Monday, September 20, 2010

The Learning Curve

There is a tidal wave, which is often caused by some weather condition, a tsunami, which is conventionally regarded as  being the by-product of a seismic event, and the learning curve, which is occasioned when an individual is confronted with a mounting surge of awareness that understanding of a process or system is likely to be overwhelming.

For lo these many years, you have been close to the point of inundation by the learning curve of writing, sometimes being buoyed beyond the crest by the momentum of the current.  The buoyancy led you to believe that you were so to speak on peer terms with the learning curve, able to cope with it in most of its demanding clamor for undivided attention.  This is a feeling that allows you to float your way into the next project, whatever it might be, with a margin of confidence, but no sooner is the draft underway, perhaps even completed in first draft, when you become acquainted once again with that most devious and dangerous of waves, the learning curve.

All right, have it your way; you will never be so significantly beyond it that you will be able to body surf your way through the next project, never land ashore without some drag marks or without the feel of having been taken for a head-rattling, topsy-turvy tumble.  For every technique or device you learn, the next project presents you with the reality of encounter with a wave of such grand, formidable, imposing size as to cause you shivers of anticipation for the ride ahead.  There was at first a direct proportion between what techniques you were aware of and your ability to execute them with some measure of success, but you have long since reached the point where your ability to execute and your desire to include yet greater depth rely more on accident and randomness than any ability you have to measure the distance between them.  It is not constant.

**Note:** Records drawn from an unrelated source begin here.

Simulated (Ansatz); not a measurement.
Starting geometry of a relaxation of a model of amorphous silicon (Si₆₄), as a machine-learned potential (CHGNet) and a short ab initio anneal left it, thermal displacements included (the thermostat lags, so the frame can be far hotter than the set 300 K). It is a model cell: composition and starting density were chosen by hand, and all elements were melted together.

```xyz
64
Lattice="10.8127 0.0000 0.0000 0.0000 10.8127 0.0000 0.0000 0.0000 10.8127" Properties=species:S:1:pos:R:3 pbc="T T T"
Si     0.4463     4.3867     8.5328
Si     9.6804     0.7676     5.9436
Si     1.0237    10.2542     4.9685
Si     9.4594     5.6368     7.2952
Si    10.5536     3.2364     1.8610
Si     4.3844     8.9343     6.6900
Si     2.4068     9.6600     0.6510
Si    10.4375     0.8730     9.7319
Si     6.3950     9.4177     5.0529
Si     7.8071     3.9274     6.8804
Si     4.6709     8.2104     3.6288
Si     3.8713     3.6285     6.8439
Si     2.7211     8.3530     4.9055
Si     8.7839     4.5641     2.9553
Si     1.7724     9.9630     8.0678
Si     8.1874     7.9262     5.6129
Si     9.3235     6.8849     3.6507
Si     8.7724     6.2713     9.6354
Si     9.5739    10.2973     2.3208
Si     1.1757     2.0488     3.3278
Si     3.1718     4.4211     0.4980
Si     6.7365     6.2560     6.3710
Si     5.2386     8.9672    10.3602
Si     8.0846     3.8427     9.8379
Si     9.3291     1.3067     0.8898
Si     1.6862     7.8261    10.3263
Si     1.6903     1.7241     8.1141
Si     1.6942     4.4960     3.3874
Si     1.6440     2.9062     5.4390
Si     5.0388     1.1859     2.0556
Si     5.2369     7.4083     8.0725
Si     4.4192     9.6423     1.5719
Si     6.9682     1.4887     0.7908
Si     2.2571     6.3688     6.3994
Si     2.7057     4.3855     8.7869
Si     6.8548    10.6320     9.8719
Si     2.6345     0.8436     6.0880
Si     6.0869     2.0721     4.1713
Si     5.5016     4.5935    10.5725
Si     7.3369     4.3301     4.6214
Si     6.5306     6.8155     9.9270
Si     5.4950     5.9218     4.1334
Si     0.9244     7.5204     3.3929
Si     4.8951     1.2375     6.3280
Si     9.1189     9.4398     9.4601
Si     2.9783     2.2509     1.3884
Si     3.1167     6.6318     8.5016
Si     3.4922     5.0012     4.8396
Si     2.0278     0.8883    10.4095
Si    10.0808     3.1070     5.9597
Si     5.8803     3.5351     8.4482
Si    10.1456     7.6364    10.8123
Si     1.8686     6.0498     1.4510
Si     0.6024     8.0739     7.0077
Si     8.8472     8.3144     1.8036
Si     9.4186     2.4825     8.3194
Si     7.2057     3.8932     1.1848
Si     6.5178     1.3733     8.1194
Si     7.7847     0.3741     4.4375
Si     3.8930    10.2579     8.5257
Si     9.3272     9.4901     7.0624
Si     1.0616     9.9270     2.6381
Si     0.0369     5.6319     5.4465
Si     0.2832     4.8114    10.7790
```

So, as Nick Caraway observes in The Great Gatsby, you beat on, boats against the current, borne back ceaselessly into the past.  Your past is not Gatsby's nor anyone else's except the point from which you began and now measure yourself; it is much your own moments of beginning, what you thought and felt at the time.  The discovery that saves you, often buoys you aloft, is the recognition that it seemed magic then, that you could enter it with a mantra, an Open sesame straight from Ali Baba.  You know any number of mantras but none of them works in this context.  What you have is the magic from that time, beckoning you forth to try once again.

1 comment:

lascrofa said...

luckily I am wearing a life jacket and I am going to take my time surfing that learning curve while observing and learning the style of people that make it safely to the shore! Got plenty of tiramisu' on my board to keep me out there forever! I love your writing!